A US doctor and amateur big game hunter has paid $150,000 for the right to knock-out and later release an exceedingly rare red Gyarados in a game of Pokémon. The man claims that his actions were actually an act of kindness.
According to reports, the hunter met up with Brian Johnson, a seasoned Pokémon player, in a remote parking lot to complete their transaction. Once he confirmed that the money was in his account, Johnson battled the anonymous thrill-seeker with a shiny Gyarados whose every move has been replaced with a Splash. The hunter, not wanting to take any chances, unleashed his Dragonite on the heavily-weakened monster, taking it down with two precise hits of its Hyper Beam. By Johnson’s account, his Pokémon did not seem to suffer.
Once the shiny Gyarados was left unconscious, Johnson traded it to the hunter for a Lvl 1 Rattata. What happened next shocked and angered Pokémon conservationists and Pokémon rights activists, as the creature’s new owner accessed Bill’s computer and released the rare Gyarados, making it impossible to recapture it. “A lot of people have a problem with what I did,” the hunter commented, “but I stand by my actions. The shiny Gyarados was never meant to be owned by anyone. It belongs in digital nature. I set it free. It had nothing to do with obtaining a sick pleasure from depriving other people of rare Pokémon. This erection I’m sporting right now is about something unrelated.”

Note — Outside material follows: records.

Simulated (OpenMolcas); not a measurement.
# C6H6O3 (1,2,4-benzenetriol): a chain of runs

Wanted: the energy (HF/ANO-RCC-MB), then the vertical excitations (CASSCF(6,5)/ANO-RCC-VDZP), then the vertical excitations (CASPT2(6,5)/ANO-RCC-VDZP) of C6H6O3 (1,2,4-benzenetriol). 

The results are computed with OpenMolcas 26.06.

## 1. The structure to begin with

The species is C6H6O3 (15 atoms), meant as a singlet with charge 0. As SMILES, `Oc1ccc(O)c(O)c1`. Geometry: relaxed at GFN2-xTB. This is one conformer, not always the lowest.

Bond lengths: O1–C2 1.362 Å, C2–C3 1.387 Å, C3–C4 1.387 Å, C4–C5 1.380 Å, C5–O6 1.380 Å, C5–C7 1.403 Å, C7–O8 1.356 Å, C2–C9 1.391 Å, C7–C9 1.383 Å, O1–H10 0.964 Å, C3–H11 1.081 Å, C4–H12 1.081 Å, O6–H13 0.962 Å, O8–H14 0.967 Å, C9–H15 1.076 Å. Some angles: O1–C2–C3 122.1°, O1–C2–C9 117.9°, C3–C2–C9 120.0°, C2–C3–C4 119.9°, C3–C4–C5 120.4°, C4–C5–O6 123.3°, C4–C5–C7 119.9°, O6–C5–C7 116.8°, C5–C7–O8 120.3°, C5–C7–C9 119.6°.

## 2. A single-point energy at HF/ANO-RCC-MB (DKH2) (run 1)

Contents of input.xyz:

Although shiny Gyaradoses are very rare, there are currently no laws or regulations prohibiting the capturing, trading, or indeed releasing of them. Nonetheless, the actions of the anonymous hunter have attracted a lot of comments and even death threats from all over the world, including: “Aw dude, really?!” “What a waste,” “Kill yourself,” and frightfully frequent uses of the n-word. The incident has also spawned an avalanche of internet memes condemning the release, most of them also containing frightfully frequent uses of the n-word.
Others have defended the hunter’s actions, and pointed out that the money he paid will most likely go to Pokémon conservation efforts. However, when we reached Brian Johnson to ask what he’s planning to do with his money, he refused a comment on the grounds of being “too busy doing ALL THE METH IN THE WORLD!” Shiny Gyaradoses continue to be an endangered species.